Since Marcin plans to change the get/set interface
of the library it would be better to arrange
review for rev6, within reasonable time interval
(few months, not in a year). I would be happy
with current acceptance as well,
as futher improvement are very likely.
The library has potential to be very useful
for real world application (in current form
and even more in rev6).
Clearly, domain for the library is to read/write
configuration data, not to serve as generic tree
or complete XML parser.
Temptation to extend the now simple API into
giant does-it-all tool may result in something
practically no one would dare to use.
I do not see the overlap with PO as obstacle.
Merge between PT and PO is unlikely - I have
never seen anything like this on Boost so far.
Things that need improvement:
------------------------------------------
1. Examples, examples, examples.
Adding many small but complete examples
into documentation is the most effective way
how to increase acceptance of the library
among users. No one is interested
in reading lenghty manual just to get a value
from INI.
If the documentation is already too big drop
reference, heck, drop anything but add examples.
As others had pointed, there is more to improve
in the documentation.
2. Limitation of the library should be clearly spelled,
especially for XML. I am in favour to limit XML features
as much as possible - it is not task of simple
configuration tool to provide validating parser
and whatnot.
Rename te library to "simple property tree"
if people cannot stop requesting more.
Existence of ptree is no barrier for anyone to
create "powerfull property tree".
3. Others:
* basic_string should not be hardcoded.
There are too many string implementations floating
around.
* Optional MT safety may be added.
* Named template parameters may be used to deal
with large number of traits
* Preserving comments and whitespace in INI/JSON/INFO
could be the /most/ important reason someone
decides to use the library.
* The library should be able to read multiline data
that do not require backslash at the end. It would be
usefuul e.g. to store scipts inside configuration.
* The comand line parser should have reference to PO
and should clearly state its limits.
* It is possible and useful to extend the registry parser
(registry_ptree?).
One existing registry library can be found on:
http://synesis.com.au/software/stlsoft/help/group__winstl__reg__library.html
* The property tree itself may be serializable
as it could be part of larger application state
(this is different from using Serialization as
engine for PT).
* Support for various Unicode encodings
(frex reading UTF16 BE and
converting the strings to ANSI, all transparently).

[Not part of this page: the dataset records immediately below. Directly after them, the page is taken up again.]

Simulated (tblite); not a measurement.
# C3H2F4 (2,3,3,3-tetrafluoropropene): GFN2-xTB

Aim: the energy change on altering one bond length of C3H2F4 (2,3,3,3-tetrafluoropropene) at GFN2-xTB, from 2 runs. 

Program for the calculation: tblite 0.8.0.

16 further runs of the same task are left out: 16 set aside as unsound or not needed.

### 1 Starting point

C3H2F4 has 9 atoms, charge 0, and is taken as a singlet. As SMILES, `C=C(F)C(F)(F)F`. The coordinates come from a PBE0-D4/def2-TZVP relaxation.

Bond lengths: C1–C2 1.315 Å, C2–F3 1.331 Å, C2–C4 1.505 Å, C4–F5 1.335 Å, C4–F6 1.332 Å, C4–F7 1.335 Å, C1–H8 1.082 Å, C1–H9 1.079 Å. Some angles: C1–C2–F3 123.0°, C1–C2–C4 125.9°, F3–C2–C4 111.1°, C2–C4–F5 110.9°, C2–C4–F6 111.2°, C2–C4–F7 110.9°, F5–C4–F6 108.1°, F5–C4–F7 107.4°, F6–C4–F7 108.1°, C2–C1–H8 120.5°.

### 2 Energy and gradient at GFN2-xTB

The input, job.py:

* Overloads for parsers to parse given memory block
(e.g. mapped file, shared memory)
* An user defined datatype (e.g. boost::any) attached
to each node may be useful when one is content
with the ptree data structure and doesn't want to move
it from/to C++ structures.
Features that I do not consider as needed:
---------------------------------------------------------
* Transformation from one format to another.
Unless this capability is naturally present
in the library the tool should not get more
complicated because of it.
* Validators, type safety checkers, notifiers etc.
Usefulness for the 80% of real world applications is
IMHO the main selling point and I am far from sure
whether these features could be implemented
without sacrifying current simplicity.
* Genericity for sake of genericity.
Purpose of the lib is to read configuration
data with least of hassle and then get out of way.
It is not Boost.Tree (and should not be documented as if it is),
it is not Visitor, it is not in memory database.
* I would be very cautious with replacing parts of the
library with Serialization / Multi-index.
There are many practical consideraration
- compilation time, supported compilers,
projects with multiple executables, versioning.
People using the library just want it to work
and would not be willing to solve possible
problems related to other libraries or even
debug through 3pp libraries.
* Breaking library to parts. This is just a way
to tell intended users: "you'd better to quickly
hack up something by hand, don't bother with PT".